The Center for Rural Affairs sponsored the Empowerment for Latina Women in Business Conference, which came this week to the Ramada Inn and River’s Edge Convention Center in Columbus. Special speakers from all corners of the business world came to talk about topics like strategic planning, marketing and promotion and understanding the many legal issues that arise from starting a business. […]
In addition, Latina businesswomen from across Nebraska shared their stories about entrepreneurship and inclusion through various panels held during the event.
“We decided that there’s a real need for a conference that’s just focused on Latino and Latina business owners,” Pratt said. “We really felt that there was a need for a conference that (was) Spanish-speaking, predominantly, and only so that the attendees wouldn’t feel like they needed to have materials translated. We wanted the Latino community to feel welcome, and making it a Spanish-only conference was a really good way to target those individuals and make them feel like this resource is here specifically for them.”
Representatives from the Latino Business Centers were in attendance, including two female Latino Loan Specialists: Griselda Rendon, based in Grand Island, and Veronica Spindola, based in Columbus. Spindola said she was proud to see the event come to Columbus, and with the expanding Hispanic population, she felt that it would have an enormous impact on the local business representatives in attendance.
“The Hispanic population in Columbus is growing really fast,” Spindola said. “When you see the business side of the Hispanics, a lot of them are women, so this event being directed at women entrepreneurs in this area, I think it’s very reassuring for them. It’s going to give them a lot of information and it’s also going to give us a lot of information about what’s out there, so we can reach out to them and help them.”
Rendon and Spindola help people through a program called the Rural Enterprise Assistance Project, which sets up the Latino Business Centers across the state. Initially, there were only two, including Rendon’s office in Grand Island. Now, the program has expanded, with five different offices covering all corners of the state, including Columbus. They help businesses with loans to help them get on their way, while also providing them with the legal assistance needed to navigate a different world than the one they may be used to.
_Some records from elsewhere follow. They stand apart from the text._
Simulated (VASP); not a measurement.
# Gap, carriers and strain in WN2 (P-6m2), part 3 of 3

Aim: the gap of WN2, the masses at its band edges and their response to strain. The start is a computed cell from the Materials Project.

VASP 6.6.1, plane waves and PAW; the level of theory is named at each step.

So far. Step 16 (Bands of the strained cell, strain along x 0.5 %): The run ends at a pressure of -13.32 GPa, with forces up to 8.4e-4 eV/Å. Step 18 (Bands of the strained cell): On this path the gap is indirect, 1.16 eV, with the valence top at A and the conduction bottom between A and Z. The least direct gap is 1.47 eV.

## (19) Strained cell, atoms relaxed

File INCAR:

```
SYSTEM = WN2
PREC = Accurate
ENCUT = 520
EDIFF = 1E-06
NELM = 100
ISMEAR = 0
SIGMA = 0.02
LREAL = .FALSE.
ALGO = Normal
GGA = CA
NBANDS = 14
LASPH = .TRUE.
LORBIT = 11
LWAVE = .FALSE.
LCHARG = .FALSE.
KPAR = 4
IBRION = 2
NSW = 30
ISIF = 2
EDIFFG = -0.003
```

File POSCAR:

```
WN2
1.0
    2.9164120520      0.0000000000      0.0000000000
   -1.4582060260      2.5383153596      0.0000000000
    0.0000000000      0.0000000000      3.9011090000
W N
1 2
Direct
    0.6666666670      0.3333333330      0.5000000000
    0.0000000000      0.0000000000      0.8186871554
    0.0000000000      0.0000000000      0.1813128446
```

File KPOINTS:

“The advantage of this is helping to guide businesses and making sure they’re doing the legal way,” Rendon said. “Back in our countries, anyone can set out a table and sell stuff. There are no legalities as far as registering the business name, getting the EIN, paying sales tax, anything like that. Coming to the United States and having to do that, it’s complicated. They don’t understand the process, some of them may not be doing it (right) and then they run into issues. We’re here to help them with that.”
All legalities aside, the main purpose of the event was to get Latina women more engaged with their business. Center for Rural Affairs officials hoped that people would have more knowledge about resources and people that they could contact if they needed the help, from Centro Hispano here in Columbus to the various Latino Business Centers across the state. Mainly, they just wanted people to be more informed and better prepared.
“We really care about the networking that’s happening,” Pratt said. “We want them to understand from the network of people around them what they should be doing as a business owner to be successful. When they leave this conference, they’ll come away with the resources and networks that they can call on in the future. (Even) if they don’t need these resources right now, they might in one to five years, and we want them to know where these resources are and how to get a hold of them.”